Catholic News Service recently reported a story about itself — and the news wasn’t good.
The service will soon shutter its U.S. operation after more than a century of being recognized as a trusted, unbiased news source in the Catholic community and beyond. Come January, when its two U.S. bureaus [Washington and New York] close, 21 staffers will lose their jobs.
According to CNS’s publishers, the United States Conference of Catholic Bishops, the Rome bureau will remain open. That’s a small consolation, however, because there’s no shortage of outlets covering Vatican news. Reporting the story of the Church in the U.S. is what makes CNS relevant, and therefore, valuable.
Today’s “environment” needs more trusted news sources, not fewer, especially because so many Catholic publications rely on CNS to supplement their own coverage. It’s a common practice in the business; the New York Times and The Wall Street Journal subscribe to and publish Associated Press content.
Naturally, more than 150 American Catholic publications that operate with small teams, use the same strategy.
CNS material is used to provide readers with news from the Catholic perspective — for example — the latest on the Supreme Court’s Roe v. Wade ruling leak, the ongoing crisis at the U.S.-Mexico border, and the war in Ukraine.
At this time, we don’t know if the USCCB’s decision to close down the U.S. operation was financial or philosophical. Either way, it may prove to be a costly one, especially when Pope Francis called on clergy to use media to create discipleships among the faithful. Without a trusted source run by objective lay professionals, that message may get muddied or lost.
On the other hand, the secular news media may fill some of the void, but Catholic leaders often criticize it for being biased against the Church or for omitting needed context.
Nationally, the absence of CNS will also have consequences. CNS is considered the “gold standard” in Catholic news coverage. So much so, that editors and reporters at secular outlets turn to the service when stories about the Church make headlines. As a result, information and added context included in a CNS article often make it into their own stories.
What about The Tablet? While most of our content originates from our own staff, we use CNS to supplement coverage, both online and in print. On the flip side, CNS often selects original Tablet articles and columns and distributes them nationally. While losing the service will pose challenges, The Tablet will adapt, as it has done throughout its 114-year history.

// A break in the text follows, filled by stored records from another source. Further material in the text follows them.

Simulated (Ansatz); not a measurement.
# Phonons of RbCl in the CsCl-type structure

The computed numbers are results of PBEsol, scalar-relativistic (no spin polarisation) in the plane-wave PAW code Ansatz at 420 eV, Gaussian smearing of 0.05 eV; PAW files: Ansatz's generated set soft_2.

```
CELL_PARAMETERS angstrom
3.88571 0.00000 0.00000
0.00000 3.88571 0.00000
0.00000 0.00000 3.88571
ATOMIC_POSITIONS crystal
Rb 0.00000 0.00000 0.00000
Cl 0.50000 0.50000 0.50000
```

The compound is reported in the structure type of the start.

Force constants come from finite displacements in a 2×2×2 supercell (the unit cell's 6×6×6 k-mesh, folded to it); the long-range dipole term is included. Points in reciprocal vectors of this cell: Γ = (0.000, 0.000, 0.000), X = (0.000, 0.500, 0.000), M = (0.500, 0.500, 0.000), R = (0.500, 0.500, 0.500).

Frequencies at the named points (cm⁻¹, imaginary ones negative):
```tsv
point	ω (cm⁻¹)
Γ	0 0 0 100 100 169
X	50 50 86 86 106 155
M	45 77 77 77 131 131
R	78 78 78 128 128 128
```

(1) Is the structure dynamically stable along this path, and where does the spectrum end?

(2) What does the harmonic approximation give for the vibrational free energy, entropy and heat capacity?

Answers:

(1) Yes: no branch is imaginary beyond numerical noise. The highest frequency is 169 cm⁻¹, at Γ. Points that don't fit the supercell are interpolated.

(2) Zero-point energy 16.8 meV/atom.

In a world where we are bombarded with thousands of messages daily, where obscure sources are given the same weight as credible ones, and where agenda-driven journalism aims to shape opinion rather than to inform it, CNS tells the story of the Catholic Church with accuracy and fairness. Its closure will mark the end of an era and will, sadly, place other Catholic publications in danger of suffering a similar fate.
If Catholic news outlets, especially on the diocesan level, exist to record the history of their Church — to show the faith in action — the loss of CNS should serve as a wakeup call and prompt dioceses to renew commitments to their own news operations.